HTTP compression
HTTP compression allows the response body of an HTTP transation to be compressed to reduce its size, saving bandwidth and decreasing page load times. The gzip, deflate and brotli algorithms are supported.
gzip and deflate are almost identical; since deflate doesn't include a checksum, it is slightly faster than gzip. However, some common web browsers implement a broken version of deflate, so gzip will be preferred over deflate if the client requests both.
Brotli is a newer algorithm specifically designed to perform well for typical HTTP content (like HTML), but is much slower than gzip for modest gains in compression ratio. (It is designed for content to be pre-compressed rather than compressed on demand.)
SDCH (an experimental delta-compression algorithm) is not supported.
HTTP compression is enabled by default. To disable compression on an Ingress,
set the ingress.kubernetes.io/compress-enable annotation to "false":
metadata:
annotations:
ingress.kubernetes.io/compress-enable: "false"
HTTP compression is only used for certain file types. It doesn't make sense to compress images, for example, since common image file formats already include compression, and a second layer of compression would only waste CPU cycles without any reduction in file size.
By default, the following content types are compressed:
text/csstext/x-componenttext/plainfont/opentypeimage/svg+xmlimage/x-iconapplication/atom+xmlapplication/rss+xmlapplication/javascriptaplication/x-javascriptapplication/jsonapplication/vnd.ms-fontobjectapplication/x-font-ttfapplication/x-web-app-manifest+json
This is a reasonable default list for most sites, but if you want to provide
your own list, set the ingress.kubernetes.io/compress-types annotation:
metadata:
annotations:
ingress.kubernetes.io/compress-types: "test/css application/javascript application/vnd.my-special-type"

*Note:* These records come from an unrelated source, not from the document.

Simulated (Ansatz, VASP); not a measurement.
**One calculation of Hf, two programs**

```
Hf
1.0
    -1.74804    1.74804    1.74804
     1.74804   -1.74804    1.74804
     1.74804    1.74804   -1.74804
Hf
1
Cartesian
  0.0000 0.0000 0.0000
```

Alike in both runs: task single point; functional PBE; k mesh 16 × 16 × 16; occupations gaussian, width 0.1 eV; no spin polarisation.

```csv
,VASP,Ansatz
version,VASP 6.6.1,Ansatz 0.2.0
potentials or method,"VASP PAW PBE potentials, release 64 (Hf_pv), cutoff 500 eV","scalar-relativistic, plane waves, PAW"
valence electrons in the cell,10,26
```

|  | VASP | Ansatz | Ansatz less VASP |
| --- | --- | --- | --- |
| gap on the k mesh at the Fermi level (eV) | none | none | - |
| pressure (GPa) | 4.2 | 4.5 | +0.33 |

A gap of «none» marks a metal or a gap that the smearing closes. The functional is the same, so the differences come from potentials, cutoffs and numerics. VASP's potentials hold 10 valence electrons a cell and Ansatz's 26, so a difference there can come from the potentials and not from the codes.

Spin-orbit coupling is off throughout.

HTTP compression and caching
TS always fetches uncompressed documents from the origin server (the application), and stores uncompressed pages in its cache. If the client requests a compressed response, the document is compressed on the fly while sending it to the client.
This avoids a common problem with caching based on the value of the
Accept-Encoding header (e.g. using Vary): if a compressed version of the
document is cached, and the client requests an uncompressed version, TS will go
to the origin to fetch the new version. If the page has changed and not been
purged in the mean time, this can lead to different version of the document
being returned depending on whether the client supports compression, leading
to strange and difficult to debug problems.
The disadvantage of this method is that it increases TS CPU usage; this may
become an issue if you are serving a lot of traffic (several hundred Mbits/sec
or more). If this is an issue for you, you can disable compression on the
Ingress, and return compressed responses from your application instead, using
Vary: Accept-Encoding.
We may implement a more efficient compression mechanism (likely a hybrid of these two options) in a future release.
HTTP compression and TLS BREACH
Document types that commonly contain sensitive content (such as text/html)
are not included on the default compression list. This is because compressing
those content types can leave applications open to the TLS
BREACH attack, allowing plaintext page
content (such as CSRF tokens) to be recovered from encrypted data.
If you add these content types to the compress-types list, especially
text/html, you must ensure your application is not affected; for example if
your application:
- does not include sensitive data in the page body;
- does not use TLS and is therefore insecure anyway;
- includes sensitive data in the page body, but does so in a way specifically designed to resist attack via BREACH (for example, Django version 1.10 or newer).
If you are not certain that your application meets at least one of these requirements, you should not enable compression of HTML.
There are methods to mitigate BREACH in the proxy layer, for example "length hiding", which obfuscates the length of the returned document by appending random comment data to the HTML. We may implement this in a future version if there is any user demand for it.